Note 1 – Nature of Business and Basis of Presentation
MGIC Investment Corporation is a holding company which, through Mortgage Guaranty Insurance Corporation (“MGIC”) is principally engaged in the mortgage insurance business.  We provide mortgage insurance to lenders throughout the United States and to government sponsored entities to protect against loss from defaults on low down payment residential mortgage loans.

The accompanying unaudited consolidated financial statements of MGIC Investment Corporation and its wholly-owned subsidiaries have been prepared in accordance with the instructions to Form 10-Q as prescribed by the Securities and Exchange Commission (“SEC”) for interim reporting and do not include all of the other information and disclosures required by accounting principles generally accepted in the United States of America (“GAAP”). These statements should be read in conjunction with the consolidated financial statements and notes thereto for the year ended December 31, 2015 included in our Annual Report on Form 10-K. As used below, “we,” “our” and “us” refer to MGIC Investment Corporation’s consolidated operations or to MGIC Investment Corporation, as the context requires.
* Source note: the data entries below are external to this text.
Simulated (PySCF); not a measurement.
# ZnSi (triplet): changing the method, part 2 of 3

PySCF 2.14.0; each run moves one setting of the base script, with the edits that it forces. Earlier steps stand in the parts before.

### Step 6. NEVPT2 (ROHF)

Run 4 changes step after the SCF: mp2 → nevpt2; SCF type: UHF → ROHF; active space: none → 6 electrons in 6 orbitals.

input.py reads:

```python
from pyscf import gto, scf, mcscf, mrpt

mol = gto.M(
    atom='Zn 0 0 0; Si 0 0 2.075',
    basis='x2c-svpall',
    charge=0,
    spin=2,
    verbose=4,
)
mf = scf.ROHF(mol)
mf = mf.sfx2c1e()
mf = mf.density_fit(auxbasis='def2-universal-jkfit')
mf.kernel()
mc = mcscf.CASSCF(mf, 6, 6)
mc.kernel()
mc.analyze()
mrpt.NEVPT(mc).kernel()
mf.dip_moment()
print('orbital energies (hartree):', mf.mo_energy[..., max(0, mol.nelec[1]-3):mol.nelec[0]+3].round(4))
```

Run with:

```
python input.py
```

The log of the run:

In the opinion of management the accompanying financial statements include all adjustments, consisting primarily of normal recurring accruals, necessary to fairly state our consolidated financial position and consolidated results of operations for the periods indicated. The consolidated results of operations for the interim period may not be indicative of the results that may be expected for the year ending December 31, 2016.

Reclassifications

Certain reclassifications to 2015 amounts have been made in the accompanying financial statements to conform to the 2016 presentation. See Note 2 - “New Accounting Pronouncements” for a discussion of our adoption of accounting guidance related to the presentation of debt issuance costs in the first quarter of 2016, with retrospective application to prior periods.

Subsequent events

We have considered subsequent events through the date of this filing.

 
Note 2 – New Accounting Pronouncements
Adopted Accounting Standards
Presentation of Debt Issuance Costs
In April 2015, the Financial Accounting Standards Board (“FASB”) issued updated guidance related to the presentation of debt issuance costs. The updated guidance requires the presentation of debt issuance costs in the balance sheet as a deduction from the carrying amount of the related debt liability instead of as a deferred charge, consistent with the treatment of debt discounts. The updated guidance was effective for reporting periods beginning after December 15, 2015. The adoption of this guidance as of March 31, 2016 has been applied retrospectively to prior periods. See Note 3 - “Debt” for the reclassification made to our consolidated balance sheet as of December 31, 2015. The adoption of this guidance had no impact on our statements of operations or retained earnings.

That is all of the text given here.